05. Target Modules
LoRA can be applied to various weight matrices throughout a transformer architecture, but not all locations contribute equally to model behavior. The choice of target modules affects both the resulting model's capabilities and the parameter efficiency of the adaptation.
For decoder-only transformers like LLaMA, Mistral, and Phi models, the attention projection layers (Q, K, V, and sometimes O) are the primary targets. These projections control how the model attends to and processes token representations. Targeting Q and V matrices while excluding K provides a reasonable balance of parameter efficiency and behavioral impact.
The feed-forward network (FFN) layers, which comprise the majority of parameters in most transformer models, also contribute to fine-tuning effectiveness when included. Adding LoRA to the gate, up, and down projections of FFN layers increases the trainable parameter count substantially but can improve performance on tasks requiring substantial knowledge adaptation.
A common configuration targets attention Q and V projections with rank-8 LoRA while optionally adding rank-4 LoRA to FFN projections. This approach, sometimes called QLoRA with extended targeting, achieves good results with manageable parameter counts.
Different target configurations suit different task types. Classification tasks on pre-existing categories often work well with attention-only targeting. Tasks requiring substantial knowledge injection or stylistic transformation may benefit from FFN targeting as well.
Implementation varies by model architecture. Hugging Face's PEFT library provides model-specific target module configurations. Most open-source models have well-documented recommended target module names. Users should verify the actual module names in their specific model using inspection utilities before configuration.
Inspect a model from Hugging Face to list all attention and FFN module names. Use this information to configure appropriate LoRA targets.
# inspect_targets.py
from transformers import AutoModelForCausalLM, AutoConfig
def list_trainable_modules(model_name: str):
"""List modules suitable for LoRA targeting in a model."""
config = AutoConfig.from_pretrained(model_name)
print(f"Model: {model_name}")
print(f"Hidden size: {config.hidden_size}")
print(f"Intermediate size: {config.intermediate_size}")
print(f"Num layers: {config.num_hidden_layers}")
print(f"Num attention heads: {config.num_attention_heads}")
# Load model to inspect actual modules
model = AutoModelForCausalLM.from_pretrained(
model_name,
torch_dtype=torch.bfloat16,
device_map="meta" # Don't load weights
)
attention_modules = []
ffn_modules = []
for name, module in model.named_modules():
if "q_proj" in name or "v_proj" in name:
attention_modules.append(name)
elif "gate_proj" in name or "up_proj" in name or "down_proj" in name:
ffn_modules.append(name)
print(f"\nAttention Q/V modules found: {len(attention_modules)}")

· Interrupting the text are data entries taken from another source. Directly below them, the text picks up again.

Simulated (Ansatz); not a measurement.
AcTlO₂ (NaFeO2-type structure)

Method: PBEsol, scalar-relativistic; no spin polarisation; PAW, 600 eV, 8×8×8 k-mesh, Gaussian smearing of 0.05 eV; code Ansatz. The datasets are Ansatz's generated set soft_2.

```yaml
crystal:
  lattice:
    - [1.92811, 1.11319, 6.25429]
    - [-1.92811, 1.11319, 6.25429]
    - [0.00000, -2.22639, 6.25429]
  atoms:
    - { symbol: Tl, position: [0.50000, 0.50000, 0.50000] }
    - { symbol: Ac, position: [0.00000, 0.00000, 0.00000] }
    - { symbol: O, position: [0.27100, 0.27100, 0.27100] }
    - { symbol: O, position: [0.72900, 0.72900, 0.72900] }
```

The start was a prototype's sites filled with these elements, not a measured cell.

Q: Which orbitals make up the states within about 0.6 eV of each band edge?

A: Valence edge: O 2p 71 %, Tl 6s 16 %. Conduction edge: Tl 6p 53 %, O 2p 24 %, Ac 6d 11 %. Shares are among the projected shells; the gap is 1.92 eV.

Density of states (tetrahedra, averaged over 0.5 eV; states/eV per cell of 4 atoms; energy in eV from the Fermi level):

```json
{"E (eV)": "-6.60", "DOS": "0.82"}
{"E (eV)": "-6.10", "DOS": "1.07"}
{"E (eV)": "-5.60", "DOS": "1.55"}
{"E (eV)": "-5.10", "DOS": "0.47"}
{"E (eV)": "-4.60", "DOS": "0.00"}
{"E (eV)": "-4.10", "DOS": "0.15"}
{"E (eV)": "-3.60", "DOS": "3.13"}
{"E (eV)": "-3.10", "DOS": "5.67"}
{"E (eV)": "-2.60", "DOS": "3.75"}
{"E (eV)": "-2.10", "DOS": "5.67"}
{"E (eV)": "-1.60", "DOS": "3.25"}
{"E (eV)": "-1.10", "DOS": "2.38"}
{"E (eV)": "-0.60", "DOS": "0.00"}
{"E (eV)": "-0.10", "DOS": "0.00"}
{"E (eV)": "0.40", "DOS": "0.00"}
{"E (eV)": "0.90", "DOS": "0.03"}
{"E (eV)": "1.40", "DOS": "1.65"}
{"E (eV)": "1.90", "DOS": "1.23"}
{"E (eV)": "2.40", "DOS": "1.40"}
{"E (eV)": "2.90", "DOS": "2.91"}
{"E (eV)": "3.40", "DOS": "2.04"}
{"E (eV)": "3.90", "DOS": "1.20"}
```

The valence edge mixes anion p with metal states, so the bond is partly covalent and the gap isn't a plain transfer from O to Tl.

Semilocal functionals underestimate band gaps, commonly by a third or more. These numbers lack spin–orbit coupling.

print(f"FFN gate/up/down modules found: {len(ffn_modules)}")
return {
"attention": attention_modules,
"ffn": ffn_modules
}
# Example PEFT config for attention-only targeting
def create_attention_lora_config(rank: int = 8, alpha: int = 16):
return {
"target_modules": ["q_proj", "v_proj"],
"rank": rank,
"lora_alpha": alpha,
"lora_dropout": 0.05,
"bias": "none",
"task_type": "CAUSAL_LM"
}